When running a workload with a single control plane node the load balancers take 15 mins to provision

jsturtevant commented 4 years ago

/kind bug

status (as of 6/10/21):

fixed in out of tree cloud provider in https://github.com/kubernetes-sigs/cloud-provider-azure/pull/537 (included in v0.7.3+)
cherry picked into in tree cloud provider in https://github.com/kubernetes/kubernetes/pull/100110 (included in k8s 1.22+)

What steps did you take and what happened: [A clear and concise description of what the bug is.] When running a workload with a single control plane node the load balancers take 15 mins to provision.

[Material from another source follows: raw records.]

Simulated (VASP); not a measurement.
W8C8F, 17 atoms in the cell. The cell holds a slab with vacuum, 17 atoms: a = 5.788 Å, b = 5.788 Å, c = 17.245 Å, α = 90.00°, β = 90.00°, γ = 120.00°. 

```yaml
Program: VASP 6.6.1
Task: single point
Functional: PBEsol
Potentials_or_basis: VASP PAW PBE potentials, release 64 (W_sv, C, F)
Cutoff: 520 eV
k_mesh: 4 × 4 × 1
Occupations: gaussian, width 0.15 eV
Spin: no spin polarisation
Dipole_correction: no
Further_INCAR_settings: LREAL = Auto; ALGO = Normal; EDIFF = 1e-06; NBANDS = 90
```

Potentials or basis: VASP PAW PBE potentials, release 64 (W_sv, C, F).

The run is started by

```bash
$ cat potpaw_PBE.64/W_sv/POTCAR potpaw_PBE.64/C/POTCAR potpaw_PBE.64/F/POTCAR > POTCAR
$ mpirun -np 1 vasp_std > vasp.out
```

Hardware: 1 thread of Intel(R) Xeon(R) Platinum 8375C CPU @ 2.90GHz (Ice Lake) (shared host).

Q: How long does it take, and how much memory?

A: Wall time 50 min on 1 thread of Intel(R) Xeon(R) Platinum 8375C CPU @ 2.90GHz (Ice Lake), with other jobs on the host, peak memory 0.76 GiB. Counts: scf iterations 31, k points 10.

Add the following to the Creating a single control-plane cluster with 1 worker node e2e test after cluster creation:

AzureLBSpec(ctx, func() AzureLBSpecInput {
                    return AzureLBSpecInput{
                        BootstrapClusterProxy: bootstrapClusterProxy,
                        Namespace:             namespace,
                        ClusterName:           clusterName,
                        SkipCleanup:           skipCleanup,
                    }
                })

Run the e2e test and the test will fail:

./scripts/ci-e2e.sh

## commented out

Workload cluster creation                                                                                                                                                                           
[1] /home/jstur/projects/cluster-api-provider-azure/test/e2e/azure_test.go:36                                                                                                                           
[1]   Creating a single control-plane cluster                                                                                                                                                           
[1]   /home/jstur/projects/cluster-api-provider-azure/test/e2e/azure_test.go:71                                                                                                                         
[1]     With 1 worker node [It]                                                                                                                                                                         
[1]     /home/jstur/projects/cluster-api-provider-azure/test/e2e/azure_test.go:72                                                                                                                       
[1]                                                                                                                                                                                                     
[1]     Timed out after 180.000s.                                                                                                                                                                       
[1]     Service default/ingress-nginx-ilb failed to get an IP for LoadBalancer.Ingress                                                                                                                  
[1]     Expected                                                                                                                                                                                        
[1]         <bool>: false                                                                                                                                                                               
[1]     to be true                                                                                                                                                                                      
[1]                                                                                                                                                                                                     
[1]     /home/jstur/projects/cluster-api-provider-azure/test/e2e/helpers.go:97

If you connect to the workload cluster you will see the service with the load balancer is there and after 15 mins will provision. Subsequent services with load balancers will provision quickly. The logs of the controller manager will contain:

E0802 23:30:42.090814       1 azure_vmss.go:1116] EnsureHostInPool(default/ingress-nginx-ilb): backendPoolID(/subscriptions/b9d9436a-0c07-4fe8-b779-2c1030bd7997/resourceGroups/capz-e2e-72fll1/providers/Microsoft.Network/loadBalancers/capz-e2e-72fll1-internal/backendAddressPools/capz-e2e-72fll1) - failed to ensure host in pool: "not a vmss instance"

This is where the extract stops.